Ageism and Interim Management

There is a tendency to assume that employers veer towards people with less experience in the market place. Why is that? Do they consider the mature applicant to be less flexible, less driven and less technologically aware? It would be naive to think that age isn’t taken into account, when employers are looking at a prospective applicant. However the number of people working beyond the age of 65, is, apparently, rising by a third, according to the ‘office of National Statistics and so the competition for challenging senior roles will increase; this is especially true of the ‘Interim Management’ market place.

A great many ‘purchasing’ activities are ‘project’ driven – therefore it would follow that the older one is, the greater the experience on a diverse range of projects. Functional projects such as – business process re-engineering, information technology, financing of new product launches, franchising and licensing agreements, critical commercial negotiations, export development and sales improvement etc.,

In an increasingly competitive business environment, mature ‘Interim Managers’ would be required for their length of experience for short-term needs arising from acquisitions or sudden take-overs; relocation and expansion or consolidation of facilities in the office or manufacturing environment; privatisation issues; start-up or close-down of a company, subsidiary or division; productivity, efficiency or profitability improvement needs. The list is endless. Many organisations managing ‘change’ find the best way to ensure success and of course avoid costly mistakes is to appoint a senior interim manager who has the necessary skills at hand to quickly establish what needs to be done; that well-trodden path of maturity and experience is required to ensure that these needs are translated and understood properly and very importantly to ensure it all happens on time.

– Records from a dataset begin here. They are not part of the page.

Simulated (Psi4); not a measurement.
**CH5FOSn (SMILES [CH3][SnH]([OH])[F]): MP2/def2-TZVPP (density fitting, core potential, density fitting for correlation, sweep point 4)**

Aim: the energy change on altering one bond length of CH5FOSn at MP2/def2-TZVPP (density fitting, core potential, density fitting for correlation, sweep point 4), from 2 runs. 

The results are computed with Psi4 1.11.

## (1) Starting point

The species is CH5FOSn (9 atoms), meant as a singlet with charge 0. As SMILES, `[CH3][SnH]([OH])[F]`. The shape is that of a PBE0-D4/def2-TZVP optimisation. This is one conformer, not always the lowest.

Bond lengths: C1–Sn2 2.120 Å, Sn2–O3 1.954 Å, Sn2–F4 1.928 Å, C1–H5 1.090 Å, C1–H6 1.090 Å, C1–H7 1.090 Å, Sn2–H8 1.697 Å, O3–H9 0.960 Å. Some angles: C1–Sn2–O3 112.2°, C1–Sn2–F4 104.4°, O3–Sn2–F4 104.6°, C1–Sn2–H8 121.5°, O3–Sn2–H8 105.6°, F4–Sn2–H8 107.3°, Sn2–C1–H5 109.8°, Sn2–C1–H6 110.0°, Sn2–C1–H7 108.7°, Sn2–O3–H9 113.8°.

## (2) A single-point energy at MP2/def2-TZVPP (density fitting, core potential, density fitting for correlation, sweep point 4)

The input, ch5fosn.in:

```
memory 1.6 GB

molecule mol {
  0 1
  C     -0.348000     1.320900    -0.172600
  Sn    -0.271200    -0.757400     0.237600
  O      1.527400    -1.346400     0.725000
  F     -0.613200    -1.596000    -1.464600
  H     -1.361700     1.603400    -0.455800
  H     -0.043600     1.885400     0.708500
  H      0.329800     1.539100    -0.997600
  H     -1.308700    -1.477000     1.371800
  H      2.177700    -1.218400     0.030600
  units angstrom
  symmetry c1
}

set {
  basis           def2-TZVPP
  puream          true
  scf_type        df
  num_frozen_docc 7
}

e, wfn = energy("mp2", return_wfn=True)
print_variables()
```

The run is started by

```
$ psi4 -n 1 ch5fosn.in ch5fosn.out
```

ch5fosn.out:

Often project times are in fact cut dramatically leading to considerable competitive advantages and substantial budget and cost savings.

In today’s climate as companies have down-sized-thus causing the loss of a senior executive, for whatever reason, this can often cause a very negative impact on many organisations. Therefore experienced interim managers ‘come into their own’ during times of crisis, filling gaps caused by sudden departures of key executives, for reasons of sickness, resignation or death; for dismissals, both planned and unplanned; protracted recruitment difficulties, caused by scarcity or unusual market factors; maternity leave cover etc., It is vital, therefore, given these scenarios, that speed is of the essence. Having gained this enormous wealth and breadth of experience, the more mature applicant is sensibly overqualified and has the ability to be able to step in at a moment’s notice and has the ‘know how’ to make a virtually immediate impact on the defined tasks, to fill the vacuum of leadership, to be a self-starter and to literally ‘hit the ground running!’

The experienced and more mature ‘Interim Managers’ are often the preferred choice when it is necessary to fill a critical vacancy, pending recruitment. Often senior executives can take around six months or more to recruit and of course the client really cannot afford to wait that long. The primary objective is to ensure that business momentum is maintained with the ‘day-to-day’ running of an organisation. The senior ‘Interim Executive’ must, therefore, be immediately available and suitably very experienced and certainly over-qualified to be effective immediately on day one.

The client may wish the interim not to make hasty changes until the full-time recruit arrives, so that the individual is able to stamp their own mark on the company. However, engaging an experienced interim enables the client to obtain an outsider’s impartial view of the business and to achieve some rapid deliverables. They have no agenda and are able to take unpopular decisions if necessary. The older interim would probably have far more confidence to be able to do this, as it only with maturity and experience of people and situations over a lengthy period of time, that would enable them to make some very tricky decisions. The more junior members of an organisation are more likely to listen and respect their judgement as they are able to stand outside the internal politics. Some very confident negotiating skills, would be an absolute necessity!

It is therefore no surprise when analysis of the age of all executives shows that 85% are between 40 & 60 years. It is generally considered that below the age of 40 it is less likely that an individual will have the necessary experience to meet the demanding standards of an ‘Interim Executive’ especially in terms of either his or her ability to transfer skills and experience quickly to a new client environment. It is therefore incumbent on the ‘mature’ applicant to challenge any perceived prejudices, by ensuring that they have presented themselves as ‘the very best person for the assignment.’